This week in our segment of Your Town, Your Life, we visit North Kingstown. An area with rich history and a lot of really neat places, including a castle.
Welcome to North Kingstown, founded in 1974, more than 26,000 people call the quaint community home. Including retired teacher Jan Breault.
"This area is so old, it's got to be something we preserve," said Breault.
Breault cherishes the history of the area so much, she became a volunteer at Smith's Castle. A two story wooden home hidden at the end of a dirt road with a history that spans 4 centuries. It doesn't look like a castle, but there's a reason for its name.
Breault said, "When the British came here, castle was the word they used to mean a safe place."
Settler Richard Smith is the business partner of Roger Wiliams and motivation for the Castle's name. The two ran a trading post at the castle back in the early 1600's. But even before then, The Naragansett's were on the land. That is until Roger Williams convinced them to share.
"We're not here to disturb your life or take your land and of course that's not the way it worked out at all," laughed Breault.
Soon after, William's took off to England to get a charter from the King to allow the colony of Rhode Island to self rule. It did, peacefully, between the English and Native Americans for nearly four decades. Until King Phillips war, or the Great Swamp Massacre in 1675. That's when the original Smith's Castle was burned down. Forty soldiers were buried on the land.
Breault said, "The Native Americans that were part of the Great Swamp Battle were sold into slavery or killed."
Breault showed us an orginal list with the names of slaves living at Smith's Castle and their worth in pounds.
"The more the skill, the more the value of their property," said Breault.
The Castle was rebuilt and over the next 2 hundred years it was a trading post, dairy farm, and clothing mill.
Until some local families bought the property in the 1948 and made it into the museum it is Today.
The Castle is still open because of volunteers who host fundraisers, school tours, and even weddings on the lawn.
The area also lays claim to the picture on the dollar bill. Gilbert Stuart was born in Saunderstown. He painted the portrait of George Washington you see on the one dollar bill.
You can still visit Stuart's birthplace. Tours include the house and a working flour mill. It's a beautiful setting. It's closed now for the Winter but reopening in the Spring.
There are also some historic churches in the area too, including the Baptist church on Old Baptist Road. It is one of the oldest churches in the United States. Built back in 1703.
There's also the Poplar Point Lighthouse, which was built in 1831. It's in the Wickford area. It is the oldest surviving wooden lighthouse tower in the nation.
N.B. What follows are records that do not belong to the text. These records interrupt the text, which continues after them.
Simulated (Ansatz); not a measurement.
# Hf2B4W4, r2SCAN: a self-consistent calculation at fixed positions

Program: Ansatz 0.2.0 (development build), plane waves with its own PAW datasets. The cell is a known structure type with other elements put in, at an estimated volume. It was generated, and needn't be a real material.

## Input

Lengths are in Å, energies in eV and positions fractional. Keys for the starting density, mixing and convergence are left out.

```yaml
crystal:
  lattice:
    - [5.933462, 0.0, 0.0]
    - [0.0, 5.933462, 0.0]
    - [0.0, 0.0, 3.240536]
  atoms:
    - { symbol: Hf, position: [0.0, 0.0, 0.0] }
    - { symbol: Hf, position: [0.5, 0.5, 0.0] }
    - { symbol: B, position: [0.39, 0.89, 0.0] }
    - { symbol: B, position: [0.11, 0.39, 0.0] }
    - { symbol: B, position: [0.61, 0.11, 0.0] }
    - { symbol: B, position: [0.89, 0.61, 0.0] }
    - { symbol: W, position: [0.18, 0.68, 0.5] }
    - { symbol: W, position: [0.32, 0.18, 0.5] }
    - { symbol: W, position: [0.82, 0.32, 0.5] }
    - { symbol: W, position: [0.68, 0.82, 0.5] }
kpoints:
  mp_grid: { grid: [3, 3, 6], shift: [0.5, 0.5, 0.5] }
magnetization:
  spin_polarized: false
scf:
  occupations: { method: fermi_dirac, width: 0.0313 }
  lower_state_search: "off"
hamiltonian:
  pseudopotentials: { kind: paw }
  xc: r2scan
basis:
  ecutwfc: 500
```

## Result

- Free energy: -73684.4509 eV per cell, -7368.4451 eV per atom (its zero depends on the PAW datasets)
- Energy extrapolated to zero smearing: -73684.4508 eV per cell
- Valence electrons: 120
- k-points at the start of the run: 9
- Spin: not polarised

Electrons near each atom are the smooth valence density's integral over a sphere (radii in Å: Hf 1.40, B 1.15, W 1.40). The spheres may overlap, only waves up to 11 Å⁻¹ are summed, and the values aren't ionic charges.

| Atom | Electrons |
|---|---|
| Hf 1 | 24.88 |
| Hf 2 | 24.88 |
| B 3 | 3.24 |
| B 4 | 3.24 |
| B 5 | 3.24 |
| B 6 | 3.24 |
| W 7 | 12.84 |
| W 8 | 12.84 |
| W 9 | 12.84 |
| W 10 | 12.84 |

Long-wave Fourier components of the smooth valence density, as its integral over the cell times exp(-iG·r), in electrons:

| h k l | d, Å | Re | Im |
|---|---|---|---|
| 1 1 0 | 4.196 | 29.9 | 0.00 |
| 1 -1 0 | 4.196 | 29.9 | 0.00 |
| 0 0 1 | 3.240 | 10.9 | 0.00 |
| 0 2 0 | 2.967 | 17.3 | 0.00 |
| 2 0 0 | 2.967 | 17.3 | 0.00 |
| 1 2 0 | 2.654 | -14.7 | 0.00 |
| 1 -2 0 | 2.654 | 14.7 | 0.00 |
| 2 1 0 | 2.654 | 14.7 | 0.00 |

We can't forget The Devil's Foot rock, a natural impression that looks like a footprint. Legend has it that a woman was brewing potions on the rock, when the devil came to claim her soul. He chased her, leaving his footprint on the rock. It's located north of Wickford near the entrance to Quonset off Post Road.
We may not have discovered all North Kingstown has to offer, if it wasn't for 14-year-old Nathan St. Pierre who contacted us and convinced us it was a special place.
St. Pierre says, "its like Roger Williams in 1637 founded this town and it was so long ago and has such a long history and people need to know what its about."